Scene set for first NZ-Melanesia Symposium
PRESS RELEASE
Sir Rabbie Namaliu to set the scene for first NZ-Melanesia Symposium
For immediate release - Friday 12 September 2008:
(Wellington, NZ) Former Papua New Guinea Prime Minister Sir Rabbie Namaliu is guest of honour at a ground-breaking event aimed at tackling New Zealand’s relationship with Melanesia. He will present the opening keynote to an inaugural New Zealand-Melanesia Symposium this month hosted by the Pacific Cooperation Foundation.
The ‘Tok-Talanoa: Pathways to the Future’ theme of the Symposium on Monday 29th and Tuesday 30th September in Wellington, aims to raise issues on which New Zealand is tipped to strengthen links with the Melanesian sub-region.
The Symposium opening on the evening of the 29th will be followed by a full day of discussion on political and regional relationships, economic development, security and governance, and cultural frameworks.
Sir Peter Kenilorea, the first Prime Minister of the Solomon Islands and its current Speaker of Parliament also forms part of the Symposium line-up, alongside New Zealand’s first Maori Governor General, Sir Paul Reeves. Fiji’s former trade maestro and diplomat Kaliopate Tavola, who retired under the former Qarase government while he was in charge of Foreign Affairs, will lead a session on economic development while Pacific development expert Paul Roughan will chair a session on security and governance featuring former Papua New Guinea High Commissioner to New Zealand Bernard Narokobi as the key speaker.

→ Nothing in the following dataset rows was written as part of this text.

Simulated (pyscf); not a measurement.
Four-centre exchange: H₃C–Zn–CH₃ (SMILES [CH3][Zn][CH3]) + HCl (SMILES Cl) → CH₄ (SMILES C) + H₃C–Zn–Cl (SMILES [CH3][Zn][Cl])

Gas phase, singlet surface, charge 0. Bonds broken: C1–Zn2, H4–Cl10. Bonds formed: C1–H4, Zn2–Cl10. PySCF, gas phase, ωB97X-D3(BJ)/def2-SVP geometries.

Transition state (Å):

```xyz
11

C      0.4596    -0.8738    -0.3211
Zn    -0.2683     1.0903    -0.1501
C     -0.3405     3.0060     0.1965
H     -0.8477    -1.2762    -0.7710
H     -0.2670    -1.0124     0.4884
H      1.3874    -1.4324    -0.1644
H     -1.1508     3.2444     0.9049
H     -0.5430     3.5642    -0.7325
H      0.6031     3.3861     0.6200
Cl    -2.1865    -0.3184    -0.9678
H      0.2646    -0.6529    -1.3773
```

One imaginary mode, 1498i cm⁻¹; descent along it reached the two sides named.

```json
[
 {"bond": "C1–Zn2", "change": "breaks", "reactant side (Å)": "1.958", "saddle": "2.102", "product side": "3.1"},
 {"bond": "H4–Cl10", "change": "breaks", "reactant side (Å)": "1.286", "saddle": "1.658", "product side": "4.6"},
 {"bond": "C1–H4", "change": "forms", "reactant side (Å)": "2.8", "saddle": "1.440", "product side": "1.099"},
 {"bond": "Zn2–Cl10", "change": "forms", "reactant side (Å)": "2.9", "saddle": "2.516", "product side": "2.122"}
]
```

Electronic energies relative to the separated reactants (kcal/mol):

While Polynesian communities and nations take up much of the Pacific agenda in-country, it is the Melanesian sub-region of Fiji, Vanuatu, the Solomon Islands, Papua New Guinea and New Caledonia which is home to over 8.3million of the Pacific’s total 9.5million people; along with the same lions share of natural resources and development challenges.
The Symposium programme is aimed at getting to the heart of what role New Zealand, given its own new initiatives with migrant labour from the region and a new strategy for Pacific development, will take with Melanesia. Other leading guests and invited speakers include Vanuatu’s Motarilavoa Hilda Lini, Fiji’s Alumita Durutalo, and Christophe Sand of New Caledonia.